This study compares ethnic identity and nationalism among China's ethnic groups. Following an examination of the ethnic policies under the Qing empire, the Republic of China, and the People's Republic of China, we set out to test two opposing hypotheses on national identity in contemporary China. One hypothesis is centered around the Handominant Confucian tradition, while the other is based on the concept of the modern multiethnic Chinese state that originated during the Qing empire.

To test the above hypotheses, we take a multifaceted empirical approach by exploring the extent to which ethnic minorities are sinicized and the meaning of being Chinese. Specifically, we show how strongly different ethnic groups identify with their own languages and how important they perceive learning those languages to be as a way to carry out their respective cultural traditions. Next, we compare how different groups identify with their religions and how much importance they place on continuing their cultural heritage through religious practices. Third, we examine how intragroup identity and intergroup identity are reflected through interethnic marriage among different ethnic groups. Finally, we compare group identity and national identity in China with those in the United States and Russia, two countries with similarly dominant ethnic majorities and sizable ethnic minorities.
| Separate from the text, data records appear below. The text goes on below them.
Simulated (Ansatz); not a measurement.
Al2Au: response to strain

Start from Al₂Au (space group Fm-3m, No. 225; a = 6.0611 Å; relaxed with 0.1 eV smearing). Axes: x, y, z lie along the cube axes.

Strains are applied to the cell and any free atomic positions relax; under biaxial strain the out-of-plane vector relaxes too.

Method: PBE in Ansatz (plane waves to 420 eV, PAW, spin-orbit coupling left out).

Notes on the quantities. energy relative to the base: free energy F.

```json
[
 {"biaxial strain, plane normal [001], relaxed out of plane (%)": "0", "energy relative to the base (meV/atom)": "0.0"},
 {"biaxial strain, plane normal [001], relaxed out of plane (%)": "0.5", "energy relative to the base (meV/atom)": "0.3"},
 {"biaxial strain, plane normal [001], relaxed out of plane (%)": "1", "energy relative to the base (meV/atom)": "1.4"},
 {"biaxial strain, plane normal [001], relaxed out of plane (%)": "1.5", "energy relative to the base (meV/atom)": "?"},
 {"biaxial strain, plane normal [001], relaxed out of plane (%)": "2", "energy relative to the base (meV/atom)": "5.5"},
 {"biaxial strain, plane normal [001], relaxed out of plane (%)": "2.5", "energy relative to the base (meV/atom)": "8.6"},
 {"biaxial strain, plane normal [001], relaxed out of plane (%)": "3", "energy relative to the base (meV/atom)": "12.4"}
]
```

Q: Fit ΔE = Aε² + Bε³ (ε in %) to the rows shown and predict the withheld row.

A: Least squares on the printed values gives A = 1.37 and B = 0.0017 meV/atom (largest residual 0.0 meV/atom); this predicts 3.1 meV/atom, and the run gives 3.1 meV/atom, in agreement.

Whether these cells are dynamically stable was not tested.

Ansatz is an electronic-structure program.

One barrier to the study of ethnic relations in China is the difficulty of collecting systematic and comparable data among the ethnic groups. This study is based on a 2006-2007 questionnaire survey of nearly 1,600 students in 17 high schools. It covers some of the most politically sensitive ethnic groups in China, including the Uyghurs, the Tibetans, the Mongols, the Huis, and the Kazaks, as well as the Han majority. As far as we know, this is the first comprehensive survey of ethnic and national identities ever conducted in China. The survey adopts many questions from the 2003 National Identity Survey conducted by the International Social Survey Programme in 36 countries and regions (but not in China), and allows for a quantitative comparison of China with other countries and regions for the first time. In addition, we use the 2008 China Survey, which was based on a national random sample and jointly conducted by American and Chinese researchers. This national survey helps us further compare Chinese national identity with that in the United States and Russia.

The findings show that ethnic minorities in China expressed strong feelings of intragroup identity through ethnic-language learning, religious practices, and exclusively ethnic-based marriages. Further, Chinese ethnic minorities showed higher levels of both perceived ethnic identity and perceived national identity than their counterparts in the United States and Russia. These findings seem to support the hypothesis of national identity based on the multiethnic Chinese state. We conclude that ethnic relations in China are based on a pact between the government and the ethnic minorities, which requires the government to grant ethnic separation and autonomy while the minorities, in turn, demonstrate their loyalty to the Chinese nation-state. If the state fails to provide the promised autonomy, or the minorities fail to prove their nationalism, the deal may collapse. This study offers a rare empirical perspective to the delicate balance Beijing must maintain to preserve its legitimacy.

Separate but Loyal: Ethnicity and Nationalism in China

Introduction

The single largest ethnic group in China is the Han, which comprises 92 percent of the country's population. This high percentage, however, disguises the complexities of ethnic relations in China. Although most of the 55 officially recognized ethnic minority groups are well integrated and see little difference between themselves and the Han majority, several other groups, such as the Uyghurs, the Tibetans, the Huis, the Mongols, and the Kazaks, have posed serious challenges to the Chinese state's ability to maintain ethnic harmony. …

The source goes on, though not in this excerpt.